Scratches invariably lower the surface quality of sensitive components. Therefore, anti-scratch glasses are essential for protecting the appearance and function of electronic devices and displays. As a standard method, magnetron sputtering with multiple targets is usually employed for fabrication of hard-coating thin films on glass. It produces high coating uniformity, adhesion to the substrate, and allows precise thickness control, but is expensive.
Mass production of such glasses requires a new, simple and cost-effective fabrication method. An interesting alternative process, described in the study, is the deposition of metallic, opaque aluminium and its subsequent transformation into a transparent oxide. This method has a high potential of simplifying the process and thus making it more cost-effective, while enabling the fabrication of highly scratch resistant thin films with good transparency. This technique could be also generalized to other oxide thin films for fabrication of anti-reflective or transparent conductive layers.
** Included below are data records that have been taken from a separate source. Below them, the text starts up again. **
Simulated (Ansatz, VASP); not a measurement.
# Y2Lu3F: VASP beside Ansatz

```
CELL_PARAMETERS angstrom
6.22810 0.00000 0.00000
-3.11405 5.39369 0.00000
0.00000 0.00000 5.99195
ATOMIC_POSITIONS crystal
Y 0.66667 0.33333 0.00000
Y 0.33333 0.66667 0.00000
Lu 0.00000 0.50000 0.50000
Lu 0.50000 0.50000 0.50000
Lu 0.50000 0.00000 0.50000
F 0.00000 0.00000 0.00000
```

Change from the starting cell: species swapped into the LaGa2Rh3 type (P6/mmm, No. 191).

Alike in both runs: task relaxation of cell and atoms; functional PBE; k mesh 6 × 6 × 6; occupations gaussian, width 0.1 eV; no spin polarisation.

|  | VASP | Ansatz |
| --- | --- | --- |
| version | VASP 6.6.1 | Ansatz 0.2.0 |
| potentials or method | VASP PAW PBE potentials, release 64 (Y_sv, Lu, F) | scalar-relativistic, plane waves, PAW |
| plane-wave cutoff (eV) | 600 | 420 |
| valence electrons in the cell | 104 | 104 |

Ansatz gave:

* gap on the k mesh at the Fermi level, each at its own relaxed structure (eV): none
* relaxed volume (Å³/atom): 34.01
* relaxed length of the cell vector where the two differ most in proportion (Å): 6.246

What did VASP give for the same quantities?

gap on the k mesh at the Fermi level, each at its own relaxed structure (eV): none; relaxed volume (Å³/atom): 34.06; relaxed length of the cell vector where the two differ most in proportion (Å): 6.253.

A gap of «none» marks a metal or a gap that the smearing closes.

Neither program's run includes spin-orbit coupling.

High hardness and transparency are critically important for anti-scratch coatings. The newly developed thin films were found to contain a crystalline g-aluminium oxide, silicon, and stishovite-SiO2 as a result of inter-diffusion. High hardness values (5H to 9H) and acceptable optical transmission values at visible wavelengths (70 to 85%) were obtained. The results of this study have been published in Advanced Engineering Materials. These layers can be applied to all types of glasses, illustrating the versatility of the process and the future potential for applications in glass and display industry.